Back in 2013, after the Brooklyn Nets traded for Paul Pierce, Kevin Garnett and Jason Terry, the court at Barclays was cordoned off and filled with journalists and TV crews from national and international
media as well as the local beat reporters. WFAN went live. The owner flew in from Moscow on his Gulfstream.
When six years later, the Nets introduced Kevin Durant and Kyrie Irving — what a thrill it was to see arguably best player in basketball in black-and-white — the scene was the main court at HSS Training Center with the spectacular view of Manhattan whose cellar-dwelling team had been eclipsed for the moment. More lights, cameras, excitement.
We all know how those worked out. In case you’re new around here: They didn’t.
So maybe Wednesday’s Media Day, a barebones operation in line with the team’s limited expectations, is the smart move. Media gathered in the conference room across the hall from the main court and the Great Window. No national media. No live stream. No great views of autumn in New York. No windows at all! A couple of lights, few cameras, way less excitement.
Indeed there was one fewer local media on hand than there was a year ago. Newsday had no one there and there’s no indication they will be there during the season as well. Of the six reporters lined up in the first row, one was a Nets employee, two were newspaper beat writers, three represented blogs. No disrespect. One of them was our Lucas Kaplan, as good as anyone, period.
But that’s the way it is in September 2025. The Nets are the NBA’s afterthought. ESPN ranked the roster 30th out of 30, management, aka the front office, 25th. Vegas has them at the bottom of the betting slips. They’re the youngest team in the league … maybe ever. No NBA team is irrelevant, but among the 30 teams in the NBA, the Nets are pretty close.
With that dropback, literally as well as figuratively, what to take away from Sean Marks and Jordi Fernandez’s Q-and-A, as well as the 21 players from Fanbo Zeng, Exhibit 10 just in from China, to Terance Mann just back in Brooklyn where he grew up? Bottom line: The Brooklyn Nets look comfortable in their own skin. They’ll play to win, even if they don’t have a whole lot of talent. They’ll follow Jordi over a cliff and do what they can do, not lament what they can’t. They’re so young with nine players 22 or younger, they may not even know they’re supposed to tank! Bliss! Sure, no one is sure if Michael Porter Jr. “gets” it nor how Cam Thomas will take the challenge, but there were no surprises.
It’s the second year (okay, second and a half) of a rebuild, with the end game not yet in sight. If they get a top pick in June and Jordi continues to solidify his reputation — develops the young’uns, upsets a contender or two and above all keeps things professional, the hope is they’ll be able to attract the next superstar, the next KD? That’s a stretch, at the moment. More likely, it’ll be more of the same the next couple of years. You hear the phrase, “next two or three years” when insiders talk about the future.

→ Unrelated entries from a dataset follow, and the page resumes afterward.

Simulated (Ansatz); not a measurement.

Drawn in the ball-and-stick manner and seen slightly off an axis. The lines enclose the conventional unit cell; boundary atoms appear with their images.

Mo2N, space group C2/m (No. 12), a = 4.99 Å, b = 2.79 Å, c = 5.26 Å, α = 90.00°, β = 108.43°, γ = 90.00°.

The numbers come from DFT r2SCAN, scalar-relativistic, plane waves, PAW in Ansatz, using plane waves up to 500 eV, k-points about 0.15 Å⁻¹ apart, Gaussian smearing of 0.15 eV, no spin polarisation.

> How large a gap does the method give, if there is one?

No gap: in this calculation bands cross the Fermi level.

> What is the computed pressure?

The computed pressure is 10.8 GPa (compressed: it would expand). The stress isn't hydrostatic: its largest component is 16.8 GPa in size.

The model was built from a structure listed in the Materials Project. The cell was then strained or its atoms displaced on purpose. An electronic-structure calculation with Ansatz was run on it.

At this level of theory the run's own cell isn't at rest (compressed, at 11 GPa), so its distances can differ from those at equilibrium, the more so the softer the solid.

In an interview with New Zealand Sport Nation, Auckland native Sean Marks put it this way: “In our market that’s the exciting thing about Brooklyn, New York . We will attract stars and hopefully the right way and do it at the right time ”… not further defined
But make no mistake, while the city and borough are the lure everyone talks about, it’s Jordi who the front office thinks will bring them what they need … the head coach as first piece, the keystone. The mantra is simple: We have Jordi, the coach who can develop homegrown stars. It was, they posit, Kenny Atkinson’s coaching and development success that attracted Kevin Durant. Yes, he said it was.
In the meantime, what you see and will see for a while is going to be dictated by the CBA with its draconian sanctions for overspending, its incentives for those who manage their wallets and develop your own.
The Nets decision to use all five of their firsts, indeed adding one hours before the draft, may have puzzled some but the decision was based on the CBA and the future as much as anything else. Controllable rookie contracts — four years, first two guaranteed — have become critical in team-building, they believe. The total bill for the Flatbush 5, if all stick around for four years, is $95.7 million. It’s the balance against what’s going to be needed to pay stars without breaking the CBA bank. If they hit the lottery next year, they’ll have yet another. (When asked why they didn’t add a 2026 first — beyond their own — with all that cap space, the answer is that the picks in a great draft have to be available first. No doubt they’ll try again at the deadline.)
At some point, as Marks told his fellow New Zealanders on Sport Nation, it will be “time to press go,” but not in the fashion they did back in 2019 and 2020 “not doing any knee-jerk reaction that would be detrimental to the future of this team.” That has to be a strong suggestion that development will be their top priority for the foreseeable future until an opportunity arises, whether in free agency or when a superstar wants to move on.
The choice to have the league’s youngest roster, maybe ever; husbanding draft picks — a league-high 32; signing young players to non-guaranteed deals or to deals that are short term is all part of that development priority. Players, Marks said, understand. Well, all but one.
“Players are playing for the jersey but also what’s my next contract look like. We’ve made it very clear that signing short term deals and by keeping short-term flexibility we’re going to be able to pay players, ‘are you going to be one of them?.’” Marks told Sport Nation, while also saying, “we’ve got to teach a little bit of patience” to fans. who understandably want “immediate results.”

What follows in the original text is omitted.